In a world where the West is increasingly unwilling to be associated with autocrats, why does the West engage with and fund Hun Sen? He gets to balance the West against China, gain the legitimacy of visiting heads of state, and use the vast amounts of international investment as a patronage fund for his cronies.
First, the international community can avoid discussion that UNTAC’s democratic mission was a failure. The narrative is not that the UN tried to make Cambodia a democracy and failed, but rather that it tried to make Cambodia a democracy and is still trying. The UN summarizes UNTAC as “in one of its most complex operations, the United Nations in Cambodia oversaw a transition that led to the restoration of civil rule.” That is a spectacular political spin—entirely true and yet missing the point.
A second reason is that the West is able to cleanse itself of responsibility for the Khmer Rouge. When the United States started bombing Cambodia in 1969, the Khmer Rouge were a minor insurgency on the Vietnamese border. It was the US-backed bombing as well as a US-backed coup in 1970 that turned them into a national threat. Throughout the Khmer Rouge’s reign, the United States denied the genocide was taking place. The international community even backed the Khmer Rouge holding its UN seat until 1993 long after their crimes had been proven.

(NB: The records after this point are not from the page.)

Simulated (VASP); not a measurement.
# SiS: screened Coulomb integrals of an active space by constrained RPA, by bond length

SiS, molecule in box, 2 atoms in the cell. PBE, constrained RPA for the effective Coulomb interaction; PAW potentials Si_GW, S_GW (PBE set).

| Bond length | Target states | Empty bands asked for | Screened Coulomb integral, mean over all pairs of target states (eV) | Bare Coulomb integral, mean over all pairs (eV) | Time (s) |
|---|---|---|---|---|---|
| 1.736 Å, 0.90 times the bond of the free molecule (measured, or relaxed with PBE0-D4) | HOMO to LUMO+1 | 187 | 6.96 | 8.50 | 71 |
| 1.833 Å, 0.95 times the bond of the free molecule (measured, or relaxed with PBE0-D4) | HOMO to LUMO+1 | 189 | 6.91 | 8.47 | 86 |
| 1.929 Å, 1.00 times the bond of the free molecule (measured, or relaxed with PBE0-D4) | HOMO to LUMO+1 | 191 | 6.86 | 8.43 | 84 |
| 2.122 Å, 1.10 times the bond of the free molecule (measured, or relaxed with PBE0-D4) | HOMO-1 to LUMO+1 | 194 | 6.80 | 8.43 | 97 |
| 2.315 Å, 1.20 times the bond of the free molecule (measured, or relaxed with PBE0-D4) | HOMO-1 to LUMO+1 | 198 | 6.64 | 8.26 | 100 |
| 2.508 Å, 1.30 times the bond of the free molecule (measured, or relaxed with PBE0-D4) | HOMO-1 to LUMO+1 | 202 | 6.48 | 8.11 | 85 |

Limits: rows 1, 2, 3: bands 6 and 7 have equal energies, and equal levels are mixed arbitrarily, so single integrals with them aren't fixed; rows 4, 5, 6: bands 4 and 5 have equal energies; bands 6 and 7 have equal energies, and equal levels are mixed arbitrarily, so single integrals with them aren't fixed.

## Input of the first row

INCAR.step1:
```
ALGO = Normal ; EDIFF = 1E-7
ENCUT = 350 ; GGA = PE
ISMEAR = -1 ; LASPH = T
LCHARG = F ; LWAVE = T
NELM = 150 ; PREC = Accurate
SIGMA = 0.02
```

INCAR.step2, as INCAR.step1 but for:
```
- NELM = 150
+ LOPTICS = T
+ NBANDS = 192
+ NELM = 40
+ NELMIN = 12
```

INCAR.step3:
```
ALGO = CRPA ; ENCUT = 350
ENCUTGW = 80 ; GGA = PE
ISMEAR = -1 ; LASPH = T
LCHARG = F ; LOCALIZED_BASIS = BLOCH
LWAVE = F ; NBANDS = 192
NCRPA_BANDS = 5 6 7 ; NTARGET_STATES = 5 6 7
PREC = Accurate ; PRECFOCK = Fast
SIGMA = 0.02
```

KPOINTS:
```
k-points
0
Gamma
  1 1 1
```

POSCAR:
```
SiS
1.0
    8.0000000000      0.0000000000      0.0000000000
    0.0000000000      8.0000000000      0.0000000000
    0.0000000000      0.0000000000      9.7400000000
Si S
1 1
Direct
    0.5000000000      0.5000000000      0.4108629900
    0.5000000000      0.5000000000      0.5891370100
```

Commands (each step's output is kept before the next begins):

This paradox is not necessarily a bad thing. Cambodia is a development miracle and its people, horrifically treated throughout their history, have been able to enjoy a remarkably peaceful and prosperous period over the past 30 years. By the standards of Khmer history, their current government is democratic, tolerant, and no more corrupt than its predecessors and it has also heralded an economic golden age. So if the West is prepared to hold its nose on democratic issues, perhaps Cambodia is a model of how international aid can achieve success in dictatorships.
In September 2022, the Khmer Rouge Tribunal concluded its work, upholding a conviction for crimes against humanity against the former Khmer Rouge PM, Khieu Samphan. The tribunal, which was founded 2006, has been notoriously slow in its work and was only able to serve justice to five of the Khmer Rouge’s leaders. The past 30 years have been about Cambodia coming to terms with its history and beginning to recover. Let us hope that the next 30 will be about charting a new path as a young nation.